Credit: Glasgow European Society

EU ambassador visits the University to talk Brexit, mobility, and dialogue

By Alan Rubin Castejon

The Glasgow European Society hosted a Q&A with Serrano

The European Union’s ambassador to the UK engaged with students at a Q&A session, hosted by the Glasgow European Society (GES) earlier this month. The event was part of a series of engagements during the ambassador’s visit, which also included meetings with the outgoing Vice-Chancellor, Sir Anton Muscatelli, and other academic figures.

Conversations ranged widely, from Brexit narratives to the EU’s role in international aid.

On Brexit negotiations, the ambassador expressed disappointment with former Prime Minister Boris Johnson’s handling of the Northern Ireland Protocol. Pedro Serrano criticised the signing without implementation as “questionable.”

Emphasising the enduring significance of EU-UK relations, Serrano highlighted the EU as the UK’s largest trading partner, contributing to 48% of the nation’s income. He stressed, “the EU remains at the heart of prosperity for the UK.”

Introducing the discussion on the recently published youth mobility proposal by the EU Commission, the ambassador highlighted how youth exchanges are “fundamental to keep us united,” stressing their pivotal role in maintaining cohesion.

The proposed policy would see greater ease of movement for 18 to 30-year-olds, from reduced visa fees to waived healthcare surcharges. The plans would enable reciprocal ease of movement for both UK and EU nationals.

The policy awaits agreement by the EU Council, composed of individual member states. Should the Council reach a consensus, the Commission would be empowered to begin negotiations with the UK.

Serrano speaking with Plášil. Credit: GES

Michal Plášil, President of the GES, expressed optimism about the policy’s potential to mitigate declining European student numbers in the aftermath of Brexit: “after Brexit, we could see a decline in the number of European students in the UK, and this scheme would be an opportunity to [partially] fix this issue.”

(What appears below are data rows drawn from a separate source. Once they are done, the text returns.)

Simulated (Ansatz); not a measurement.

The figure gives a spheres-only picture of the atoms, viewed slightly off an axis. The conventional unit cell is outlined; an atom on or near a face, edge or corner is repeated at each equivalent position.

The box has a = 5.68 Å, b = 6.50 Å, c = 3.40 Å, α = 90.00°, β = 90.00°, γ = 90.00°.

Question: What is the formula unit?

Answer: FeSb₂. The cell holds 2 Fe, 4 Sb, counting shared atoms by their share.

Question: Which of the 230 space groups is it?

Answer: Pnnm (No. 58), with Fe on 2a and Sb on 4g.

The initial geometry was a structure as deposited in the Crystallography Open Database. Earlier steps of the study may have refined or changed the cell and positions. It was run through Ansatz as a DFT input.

The number of EU students at Glasgow has collapsed since Brexit, as EU students are no longer eligible for either free or Home tuition, instead being charged the same international tuition as students from anywhere else. The last cohort of undergraduate EU students is set to graduate from the University this summer.

However, both the current Conservative Westminster government and the Labour Party have preemptively rejected the proposed policy, citing red lines over freedom of movement.

On this matter, Plášil commented on behalf of the European Society: “We find it disappointing that both the UK government and the Labour Party have no plans to reintroduce the scheme, as it would benefit not only youth from the EU, but also from the UK.”

Concluding the event, the ambassador urged EU citizens to participate in the upcoming European Parliament elections, emphasising the significance of each vote in shaping the future of the European Parliament.

Plášil echoed this sentiment, stressing the importance of unity within the European Union amidst current challenges. He added, “In almost all countries, we see parties that are not particularly fond of the EU. Their goal is to destabilise and paralyse the European Parliament, which would have a negative effect on all member states.”

When asked about Germany denying entry to Ghassan Abu-Sittah, the University of Glasgow’s rector, who is a British citizen, Pedro Serrano stated that he was not aware of the situation.